Temporal: The rate at which one creates markings is the temporal rhythm.
Drawing can be done to its own temporal rhythm,
or it can be done in time with the spoken words
or with the movements of the face(s) on the screen.
With both spatial and temporal rhythms,
it is the changes in rhythm that draw attention and make statements.
The Psychology of Videoconferencing (incomplete)
In a library, it has been said, differentiation in time is overcome
to some extent
in that one can experience thoughts of authors who lived long ago.
Through videoconferencing, differentiation in space can be overcome (also only to some extent).
While videoconferencing provides a higher degree of contact
than most other forms of literary or electronic communication,
it is not and never will be a substitute for face-to-face communication.
In face-to-face communication, there is always the possibility of physical contact,
be it positive or negative, and physical contact continues to be a highlight of human existence.

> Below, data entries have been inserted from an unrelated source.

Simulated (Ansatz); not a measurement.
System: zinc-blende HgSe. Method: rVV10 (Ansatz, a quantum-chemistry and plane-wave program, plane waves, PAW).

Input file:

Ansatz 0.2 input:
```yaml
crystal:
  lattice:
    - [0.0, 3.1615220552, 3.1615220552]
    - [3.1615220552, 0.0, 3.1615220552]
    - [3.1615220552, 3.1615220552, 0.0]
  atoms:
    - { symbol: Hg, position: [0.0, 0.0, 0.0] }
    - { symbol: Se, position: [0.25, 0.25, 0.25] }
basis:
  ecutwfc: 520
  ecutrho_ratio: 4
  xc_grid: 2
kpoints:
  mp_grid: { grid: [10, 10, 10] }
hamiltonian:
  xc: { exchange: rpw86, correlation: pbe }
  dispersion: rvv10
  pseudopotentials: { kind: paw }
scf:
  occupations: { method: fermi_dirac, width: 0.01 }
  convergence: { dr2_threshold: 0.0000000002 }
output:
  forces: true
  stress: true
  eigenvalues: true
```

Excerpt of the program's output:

Participants in a videoconference can only simulate physical togetherness
and plan for actual togetherness to occur in the future.
Thus, through videoconferencing (like all mediated communication),
one plans regarding ultimate unions, the unions which actually occur in face-to-face experience.
Perhaps because it potentially offers so much
there tends to be extreme disappointment when a videoconfeence does not work.
Especially in this early stage of the field,
participants in a videoconference need to always be emotionally prepared
to scale down and simplify the event, should some tracks not be working at the moment.
One must always keep in mind that good will is the most important factor
in enabling good and productive communication.